About Pipelining numerical computation

Previous Entry Pipelining numerical computation Apr. 11th, 2006 @ 11:49 am Next Entry
How do you efficiently vectorize std::valarray?

I'm not sure how common this concept is, but it's something I've used for a couple years now for Fun and Profit. Some while back I wanted to write my own implementation of std::valarray that could use SIMD instructions to improve performance. Given a compiler with SIMD intrinsics (I used gcc at the time) there is a fairly straightforward direct implementation; you simply implement the mathematical operations by looping over the data, loading it up into SIMD registers and performing your computation. Now, for simple code such as

a = b + c;
this is fine. But what about a more complex expression? To use a trivial example, how about just evaluating a quadratic over a large amount of data?
y = a * x * x + b * x + c;
In these more complex expressions the trivial implementation falls flat on its face, and your program ends up wasting a ton of time copying data between memory and registers unnecessarily. If we consider our data in tabular form...

a1 x1 x1 b1 x1 c1
a2 x2 x2 b2 x2 c2
a3 x3 x3 b3 x3 c3
...

the trivial implementation is evaluating the expression by computing down pairs of columns, storing the intermediate values in memory each time. Ideally what we want to do is perform the computation in groups of rows, allowing us to maintain intermediate values in registers and cutting down memory use to a bare minimum.
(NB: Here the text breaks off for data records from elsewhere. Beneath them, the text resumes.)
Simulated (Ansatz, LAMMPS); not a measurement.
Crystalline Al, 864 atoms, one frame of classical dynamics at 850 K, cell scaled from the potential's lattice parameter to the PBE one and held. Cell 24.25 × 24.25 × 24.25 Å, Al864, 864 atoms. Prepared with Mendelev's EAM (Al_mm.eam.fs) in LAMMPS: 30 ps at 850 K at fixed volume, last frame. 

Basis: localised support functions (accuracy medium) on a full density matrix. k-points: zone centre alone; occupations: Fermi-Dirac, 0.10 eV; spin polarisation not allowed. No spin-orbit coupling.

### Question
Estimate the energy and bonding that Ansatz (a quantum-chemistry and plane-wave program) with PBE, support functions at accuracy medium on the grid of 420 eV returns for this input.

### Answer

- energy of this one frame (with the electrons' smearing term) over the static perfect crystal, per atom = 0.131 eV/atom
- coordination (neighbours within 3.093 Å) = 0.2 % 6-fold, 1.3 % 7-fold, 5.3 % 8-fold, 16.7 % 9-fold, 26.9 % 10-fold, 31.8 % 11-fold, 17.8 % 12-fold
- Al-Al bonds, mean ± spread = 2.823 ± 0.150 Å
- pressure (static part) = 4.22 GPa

My solution to this is what I termed 'pipelining'. Instead of directly evaluating the data, we delay computation, instead taking the expression and using it to construct a functor which describes the calculation we want to perform, thus creating a pipeline. The computation then occurs only on demand (i.e., when you attempt to take its value) at which point data can be fed into the pipeline in chunks. Each of these SIMD-register sized chunks can then be fully evaluated before moving onto the next chunk.

The basis of the code is to encapsulate raw data in an object like:

template <class T, unsigned int BlockSize>
struct _vec_data : public _vec_expr_comp<T, BlockSize>
{
  const unsigned int size;
  _vec_block<T, BlockSize> *const data;

  _vec_data(unsigned int s) :
    size(s), data(new _vec_block<T, BlockSize>[s])
  {}

  _vec_data(const _vec_data& o) :
    size(o.s), data(o.val)
  {}

  _vec_block<T, BlockSize> val(unsigned int i)
  {
    return data[i];
  }
};
Where _vec_block is a simple structure containing a single block of data (sized for your SIMD registers).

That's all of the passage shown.